Representatives from Cellar Door Inc., developers of a proposed amphitheater in Bradley, got an earful of opposition at a special workshop of the Wayland Township Planning Commission held at Wayland High School. Neighboring residents made objections based on traffic, noise and alcohol and most seemed to be saying, “leave us and our lifestyles alone.”

The Wayland Board of Education denied a request from Jim and Dawn Losinger to transfer their son to Middleville Thornapple Kellogg Schools to enroll in a computer aided design course. Jim Losinger accused the board of caring more about the $3,500 potential loss in state aid than the education of their son.

Michigan State troopers from the Wayland post reported the harvest of more than 1,200 marijuana plants in Wayland and Watson townships in just the first week of their annual Operation HEMP sweep. Statewide, authorities indicated they had seized more than 50,000 plants in 1991.

Henika Library Director Lynn Mandaville wrote a letter to the editor thanking the voters of Wayland Township for approving a millage request Aug. 4 and she placed a prominent sign outside the library saying so.

Wayland Union Schools administrative assistant Tom Tarnutzer told the school board a state grant to fund the extension of the academic year by 20 days did not cover the local district’s costs, so plans were scrapped.

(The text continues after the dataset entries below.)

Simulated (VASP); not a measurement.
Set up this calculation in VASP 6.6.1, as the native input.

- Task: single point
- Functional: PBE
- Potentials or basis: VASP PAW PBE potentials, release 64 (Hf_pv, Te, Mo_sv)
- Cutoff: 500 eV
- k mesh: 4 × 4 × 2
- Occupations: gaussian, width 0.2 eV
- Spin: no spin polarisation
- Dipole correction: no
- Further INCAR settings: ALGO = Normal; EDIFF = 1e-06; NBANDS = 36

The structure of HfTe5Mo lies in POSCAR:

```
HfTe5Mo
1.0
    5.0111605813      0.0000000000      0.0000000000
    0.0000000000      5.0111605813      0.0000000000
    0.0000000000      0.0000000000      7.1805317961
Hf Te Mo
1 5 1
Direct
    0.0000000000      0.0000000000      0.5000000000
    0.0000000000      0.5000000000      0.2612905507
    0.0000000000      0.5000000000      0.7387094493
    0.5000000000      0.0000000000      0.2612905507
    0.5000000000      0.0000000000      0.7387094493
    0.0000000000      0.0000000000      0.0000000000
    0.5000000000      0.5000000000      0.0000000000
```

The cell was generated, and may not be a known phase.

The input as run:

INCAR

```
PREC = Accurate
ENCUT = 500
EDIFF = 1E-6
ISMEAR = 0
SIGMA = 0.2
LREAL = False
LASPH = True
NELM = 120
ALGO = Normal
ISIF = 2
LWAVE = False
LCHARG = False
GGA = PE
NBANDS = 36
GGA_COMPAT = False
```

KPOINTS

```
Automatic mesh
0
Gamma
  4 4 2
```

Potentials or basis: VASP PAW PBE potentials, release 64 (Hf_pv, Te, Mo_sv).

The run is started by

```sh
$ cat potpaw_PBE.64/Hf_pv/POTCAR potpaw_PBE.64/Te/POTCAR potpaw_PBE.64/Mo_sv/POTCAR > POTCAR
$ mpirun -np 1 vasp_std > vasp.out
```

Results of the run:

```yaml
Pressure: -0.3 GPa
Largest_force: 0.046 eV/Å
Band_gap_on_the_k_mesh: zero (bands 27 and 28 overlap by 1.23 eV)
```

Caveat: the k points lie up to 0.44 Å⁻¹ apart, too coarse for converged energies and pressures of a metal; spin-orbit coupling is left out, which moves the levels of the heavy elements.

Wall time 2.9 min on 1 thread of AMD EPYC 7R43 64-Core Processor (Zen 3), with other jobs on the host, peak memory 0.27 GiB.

Acting Martin Police Chief Cora Goff and the Village of Martin are at odds over hiring and firing local officers. Goff the previous October hired Tom Hosteter as a part-time officer, but then fired him in May for missing too much work. Village officials overruled her and reinstated Hosteter, who also was work part-time for Hopkins. She suggested part of the problem was that she is a woman.

The Globe published a feature story about beach volleyball, focusing on Wayland High School graduate Diane Lubberts, who is a professional in the sport.

50 Years Ago — Aug. 9, 1967

Editor-Publisher Irvin P. Helmey ran a front-page editorial, saying that despite assurances school will start Sept. 5, “Because all bargaining meetings have been held in secret, we can only speculate about faculty demands. It is apparent that at least some of the demands are unacceptable to the board because complete agreement cannot be reached… The result is that a tax-paid state labor mediator has been called to Wayland to attempt to bring about a teacher contract settlement…”

A neighborhood threshing activity, recalling practices in days gone bay, was held in Hilliards at the farm of Edward “Speed” Wykoski.

Gordon Anderson has been selected superintendent for Hopkins Public Schools, succeeding John Andreason, who resigned earlier this year to take the business manager’s post at Grand Haven Schools. Anderson had been elementary principal at Gull Lake Schools.

A mandated change in the wage scale has delayed the project to build an addition at the Henika Public Library.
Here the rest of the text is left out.